I’m always a bit hesitant to try out “the most popular” Pinterest recipes…I mean, we’ve all seen these Fails…but I am a sucker for one pot meals and couldn’t resist taking a stab at this One Pot Greek Chicken & Lemon Rice from Recipe Tin Eats. For reference, this is the photo that lured me in…
I didn’t have time to give the chicken as much of a marinade as I would have liked. We got home from work on the late side, so I was hungry and ready to get the dinner show on the road, but not having any fresh veggies on hand bought me a little marination time. RF ran to the store for some broccoli while I tossed together the marinade in a Ziploc and let the chicken sit while pulling together the remaining ingredients.
I’m pretty sure it got the minimum 20 minutes the recipe suggested, but I’m wondering if a longer soak might have somehow helped with the next step. I heated the olive oil in the only suitable pan I have for transferring from stovetop to oven. This also happens to be the pan that I usually use for browning meats – successfully, I might add. So, I got to work heating the pan to a very typical medium-high range and waited for the oil to warm to the point of steaming and beginning to bubble before adding the thighs. I got a good sizzle when they went in, but things didn’t progress well from there.
I left the meat to sear and returned a few minutes later to find that the chicken skin had melted into the pan in a fatty gooey mess. I rotated everything and tried to give it more time to caramelize, but decided to move onto the next step and remove them from the heat when it was clear that browning wasn’t going to happen and the thighs were starting to cook through. I’d rather have pale but juicy, rather than brown and dry, in the end. It was a good choice for taste, but they certainly didn’t look very pretty – much of the skin had pulled right off.
This first-level fail did leave lots of toasty brown bits on the bottom of the pan, and while the recipe called for wiping out the pan at this point, I opted instead for scraping them up and incorporating them into the rice. The onions soaked up much of this flavor during the sautée, and the rest came up when I added the water and chicken stock. I will point out that the recipe isn’t very clear at this point. The note about adding liquids lacks an end parenthesis, so I wasn’t entirely clear if I was missing something or not. I decided to just go for it and add everything listed under the rice, which worked out just fine…I guess. It still looked pretty pitiful when I put the naked chicken back on top of the cooking rice.

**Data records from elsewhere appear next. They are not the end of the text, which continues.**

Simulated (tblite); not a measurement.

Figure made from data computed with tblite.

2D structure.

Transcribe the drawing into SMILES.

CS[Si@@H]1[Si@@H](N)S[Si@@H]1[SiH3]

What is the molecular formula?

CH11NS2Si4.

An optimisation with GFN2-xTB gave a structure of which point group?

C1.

Just as I was about to put it all in the oven, I realized that there weren’t any lemon slices in my dish as there were in the original photo. Looking back at the recipe, I saw that parsley and lemon zest were listed as garnish, but no word of lemon slices. Now, if you were that kid in school who read all the way through that horrendous trick quiz that tells you 1. to read all the directions first, and 33. not to do any of the steps listed from 2-32, you likely would have read all the way through this blogger’s post to see down in the separate set of notes that she “garnished this with slices of lemon which I seared in the pan after cooking the chicken.” Who tacks a note like this onto the end of a post and doesn’t update it within the recipe?! Ugh.
Feeling creative and resourceful, and a bit like a rogue gourmet, I tucked the lemon slices between the chicken pieces before baking. Gourmet chefs do things like “tucking” flavor into a dish, right? Wrong. Well, they might, but they clearly have a better sense of what they’re doing. When those of us who are less skilled in the culinary arts “tuck in flavor”, we risk ending up with rice that is completely overpowered by lemon. Sigh. It actually might have worked out well if I had put the lemon slices on top of the chicken rather than in between it. Given their shorter marination time, they hadn’t yet soaked up much of the citrusy flavor and might’ve benefitted from a boost during baking. Plus, the lemon slices also might have made the tops of the chicken look nicer without any lovely browned skin. Oh well. This was the final result.
Looks just like the inspiration photo, does it? Yeah, no. Here, let me put them side by side for ya…
Well, not one to waste food, I sautéed the broccoli that RF picked up for us in olive oil with salt and a dash of red pepper flakes. The spice was a nice balance to the tart sweetness of the rice. And, the chicken was actually moist and delicious. In the end, our plates were clean; so, I can’t exactly claim that it was a total fail. In fact, I would make it again…with a few tweaks, of course. I will update you if I try again.